Saturday, February 28, 2009

I saw you in the wild

 


Another slow evening at work becomes a spectacular night sharing stories with Jenn on the front porch. The conversation topics covered everything from local murders to how her Grandmother escaped Nazi Germany as a Jew, and her aunt escaping Iran during the hostage crisis while eight months pregnant. We talked about her Grandmother firing a shotgun at four in the morning while out to milk the cows because a strange man had wandered onto her land. I told her about Uncle Ernie telling a kid with a gun pointed in his face to "get the hell outa here!"

Sharing stories over wine, what could be better?? If you are truly lucky, you will each have your own moments of brilliance, when you think to yourself, 'wow, now I'm really thinking... now, we're on to something special and important here.' We traded favorite poets -- I told her about Stanley Kunitz and promised to let her borrow his gardening treatise, and she introduced me to Thomas Hardy. We are planning to have poetry reading nights in our living rooms, and soon, knitting parties to follow. We laughed together about how we're such home-body dorks, and it's no wonder we're turning out to be spinsters!

For a few days there has been this glass pitcher sitting on the mosaic table here on the porch. When I first saw it out there I thought to myself, 'oh, how nice, Jenn is making sun tea!'... and then I began to notice day after day that the pitcher was still there, and so I began to think she must have forgotten her tea, and so have been expected to see it mold. But it hasn't molded, to my great suprise! Last night, I asked her about it. As it turns out, it's certainly not any drinkable tea! It's called Worm Tea. How this works is she has a few covered pails in her kitchen with composting soil and foods that has been filled with composting worms. Through the process of composting, the worms end up creating this nutrient rich liquid. By saving it, Jenn can pour it little by little into the sprouting plant projects we have all around the porch and alongside the driveway. I am in awe!! She is always teaching me something, enlightening my life with the most interesting ideas. I have never me a woman smarter than this sweet cookie.

 


In other news, I am trying to decide between camping in the Cohutta's or driving out to Cumberland Island and camping along the beach for the next four days. The original plan was to just go to the Cohutta's, but I've begun to rethink that since the temperatures are going to be in the low 20's at night. I can't imagine I will enjoy sleeping in such a cold climate, which is why I've begun to think about going to the coast instead. I was talking to my Grandmother about it a little last Sunday, while she made my mother and I a big pot of Beef Borgunon (I'm sure I didn't spell that correctly!). When she was in college, my Grandma use to go camping on the weekends by herself, she said, because that was the only way she could get her papers written. What an inspiring thought!! Wherever I end up going, I'm definately looking forward to getting some real writing done. It's been almost a year since I've written a poem, and I can feel the ache for it in my bones. Yes, my bones.

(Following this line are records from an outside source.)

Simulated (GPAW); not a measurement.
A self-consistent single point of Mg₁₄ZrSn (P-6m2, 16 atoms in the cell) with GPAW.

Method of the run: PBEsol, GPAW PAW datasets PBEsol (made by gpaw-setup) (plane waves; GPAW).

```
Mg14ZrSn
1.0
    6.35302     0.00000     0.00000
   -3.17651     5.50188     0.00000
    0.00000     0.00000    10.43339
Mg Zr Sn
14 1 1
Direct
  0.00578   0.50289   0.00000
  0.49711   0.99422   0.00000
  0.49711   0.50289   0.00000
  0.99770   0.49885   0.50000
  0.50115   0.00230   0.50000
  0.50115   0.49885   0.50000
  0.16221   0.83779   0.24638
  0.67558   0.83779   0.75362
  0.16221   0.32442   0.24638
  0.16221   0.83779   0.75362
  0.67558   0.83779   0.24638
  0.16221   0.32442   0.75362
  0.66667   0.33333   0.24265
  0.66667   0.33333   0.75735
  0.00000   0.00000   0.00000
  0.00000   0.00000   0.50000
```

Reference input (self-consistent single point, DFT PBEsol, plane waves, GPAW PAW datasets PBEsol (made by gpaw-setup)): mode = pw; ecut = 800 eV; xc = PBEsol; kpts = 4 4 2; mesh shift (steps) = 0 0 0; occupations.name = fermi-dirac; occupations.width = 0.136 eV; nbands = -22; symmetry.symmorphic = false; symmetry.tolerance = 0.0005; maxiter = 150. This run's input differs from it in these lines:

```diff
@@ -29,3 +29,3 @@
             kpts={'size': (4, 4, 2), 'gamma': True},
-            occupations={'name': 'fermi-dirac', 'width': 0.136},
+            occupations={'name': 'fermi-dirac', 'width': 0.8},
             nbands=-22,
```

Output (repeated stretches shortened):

Speaking of deep aches, I've been waking up in the mornings lately with the longing to leave. I'm so ready for the change!! Can it be March 10th already, please? I am dying to know where I will be going. I need a new future to plan. The many seedlings I've been nurturing over the last year are ready for soil! I look around this apartment I've been in now for five years -- my goodness -- and it even seems as though my things themselves are aching to be boxed and crated away. We're all restless here.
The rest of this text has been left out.